25.5.16

catastrophic happiness & fear of flying


On Sunday morning, I opened up the SF Chronicle Books section (yes, we still read a "paper" paper in my house) and was awfully pleased to see a photo of Catherine Newman along with this review of her recently published collection of essays. ("Good morning, Catherine. Would you like some coffee?")


Catherine's work is regularly published in Real Simple Magazine, Oprah, Brain Child, the NYT parenting blog Motherlode, and you can read a recent essay over at Motherwell Magazine.  Her essays are fierce, wise, poignant & funny all at once; this quote, included by Malena Watrous in the SF Chronicle review, is vivid and evocative in a way that seems particular and specific to Catherine's writing.

“Cut me open and I’m a tree trunk, rings of nostalgia radiating inward. All the years are nested inside me like I’m my own personal one-woman matryoshka doll. I guess that’s true for everybody, but then I drive everybody crazy with my nostalgia and happiness. I am bittersweet personified.”

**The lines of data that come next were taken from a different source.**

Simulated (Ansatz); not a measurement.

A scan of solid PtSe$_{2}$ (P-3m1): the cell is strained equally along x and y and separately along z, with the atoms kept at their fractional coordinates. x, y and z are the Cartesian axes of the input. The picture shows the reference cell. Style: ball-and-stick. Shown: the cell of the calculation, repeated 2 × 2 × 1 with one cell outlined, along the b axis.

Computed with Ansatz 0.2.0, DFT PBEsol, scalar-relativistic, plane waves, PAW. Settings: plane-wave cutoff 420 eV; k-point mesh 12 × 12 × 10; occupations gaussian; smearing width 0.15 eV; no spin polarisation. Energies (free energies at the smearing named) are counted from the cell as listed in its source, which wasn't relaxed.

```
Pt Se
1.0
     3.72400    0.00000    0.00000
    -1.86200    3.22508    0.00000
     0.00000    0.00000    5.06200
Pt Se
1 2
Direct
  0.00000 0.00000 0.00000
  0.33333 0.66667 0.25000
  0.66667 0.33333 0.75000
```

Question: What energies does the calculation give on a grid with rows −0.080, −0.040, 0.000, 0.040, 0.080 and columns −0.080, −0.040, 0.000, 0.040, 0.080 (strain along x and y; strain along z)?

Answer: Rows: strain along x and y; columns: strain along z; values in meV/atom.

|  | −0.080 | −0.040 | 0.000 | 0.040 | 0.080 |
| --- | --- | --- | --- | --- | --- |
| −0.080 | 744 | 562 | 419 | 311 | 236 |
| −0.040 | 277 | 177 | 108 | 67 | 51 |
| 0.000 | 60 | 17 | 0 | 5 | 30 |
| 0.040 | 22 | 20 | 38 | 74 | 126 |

Warning :: I loved this book so very much, and also mailed a copy of it to my mother for her birthday (which is tomorrow). However, if you have a Fear of Flying (and I'm not referring to the Erica Jong novel), do not read this book while cruising at 35,000 feet with a warm, soft child curled up on either side of you.  This book makes one so very aware of the preciousness and fragility of those very children; and hurtling through the heavens while reading Catherine's book, with nothing but clouds between my babies and the earth was nearly too much to bear.